The work of such bloggers as Bob Brigham of Swingstateproject.com points toward a day when the traditional campaign — tailored by Washington-based consultants, centered on 30-second TV ads, with fund-raising driven by Washington-based party committees — might become obsolete.

The significance of what Democratic bloggers doing is proven by the attention Republican and conservative operatives are paying to them.

Assessing the blogger’s role in the Hackett race, David Keating, executive director of the Club for Growth, a conservative group that supports low-tax candidates, said, “It’s a tremendously significant development. The fact that several hundred thousand dollars is raised by people outside the party system is significantly helpful to any candidate.”

“We’re looking at what they did to learn as much as we can,” he said.

"The blogosphere's most profound impact in Ohio was its ability to raise money and to give Hackett the tools to get his voice heard, when traditionally a candidate like that would never have had that kind of money and simply wouldn't have been competitive," said Simon Rosenberg, head of the New Democrat Network.

Traditionally House candidates have looked to the party committees, the Democratic Congressional Campaign Committee (DCCC) and National Republican Congressional Committee (NRCC), based in Washington, to help them with fund-raising and strategy.

A congressional contender had to pass muster with DCCC and NRCC strategists in order to get crucial backing.

Focus on targeted districts
In recent election cycles, each side has narrowed its sights to about three dozen targeted House districts.

Each party committee husbands its resources, considering it futile to spend money to try to win a district where the opposing party’s incumbent won his or her last election with 60 percent.

But Brigham envisions a vastly expanded field of battle, forcing Republicans to spend time and money to defend what have until now been considered “safe” GOP districts.

“We tried the targeted way and it hasn’t worked, so we’ll try something new,” he said.

The Republicans now hold 231 House seats, with one GOP seat vacant.

Rep. Chris Cox, R-Calif., resigned on Aug. 2 in order to become chairman of the Securities and Exchange Commission. If the GOP retains Cox’s seat, Democrats would need a net gain of 15 seats in next year’s elections to win control of the House.

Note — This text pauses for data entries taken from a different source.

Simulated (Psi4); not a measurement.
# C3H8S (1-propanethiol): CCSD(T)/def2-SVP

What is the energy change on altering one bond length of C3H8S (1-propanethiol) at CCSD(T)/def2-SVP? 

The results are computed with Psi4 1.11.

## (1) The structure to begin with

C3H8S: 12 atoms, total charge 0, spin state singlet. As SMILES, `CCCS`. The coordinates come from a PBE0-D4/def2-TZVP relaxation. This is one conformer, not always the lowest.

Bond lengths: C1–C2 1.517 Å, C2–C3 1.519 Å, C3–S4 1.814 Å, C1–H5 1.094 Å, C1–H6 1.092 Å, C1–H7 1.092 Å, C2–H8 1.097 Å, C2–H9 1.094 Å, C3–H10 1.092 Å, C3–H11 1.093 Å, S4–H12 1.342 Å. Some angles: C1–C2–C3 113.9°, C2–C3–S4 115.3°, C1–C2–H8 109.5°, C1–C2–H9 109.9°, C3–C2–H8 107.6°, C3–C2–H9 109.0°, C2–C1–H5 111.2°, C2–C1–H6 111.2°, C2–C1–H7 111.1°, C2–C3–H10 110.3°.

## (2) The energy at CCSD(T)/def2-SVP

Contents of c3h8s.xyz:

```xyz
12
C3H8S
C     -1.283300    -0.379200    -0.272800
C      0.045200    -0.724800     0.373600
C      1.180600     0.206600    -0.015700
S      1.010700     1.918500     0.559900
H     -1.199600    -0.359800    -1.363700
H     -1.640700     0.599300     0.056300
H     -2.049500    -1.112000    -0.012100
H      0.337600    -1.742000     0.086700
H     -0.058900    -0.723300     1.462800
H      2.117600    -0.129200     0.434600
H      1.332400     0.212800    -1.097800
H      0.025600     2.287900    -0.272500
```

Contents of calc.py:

On Monday, Brigham and his allies are launching a new political action committee (PAC) called "Leave No District Behind.”

Vastly expanding the battlefield
Brigham wants the Democrats to field House candidates in every congressional district, instead of allowing dozens of districts to go uncontested as they did in last year’s campaign.

He reckons that $100,000 invested in each of the uncontested House districts would at least give the Democrats a candidate and a minimal staff.

Heading the PAC will be Deborah Rappaport, who along with her husband Silicon Valley venture capitalist Andy Rappaport, ranked among the top ten donors in the 2004 campaign to so-called “527” groups, the tax-exempt organizations that engage in politicking and collect unlimited contributions.

According to the non-partisan Center for Responsive Politics which tracks campaign finances, the Rappaports gave more than $4 million in the 2004 campaign to groups such as the New Democrat Network.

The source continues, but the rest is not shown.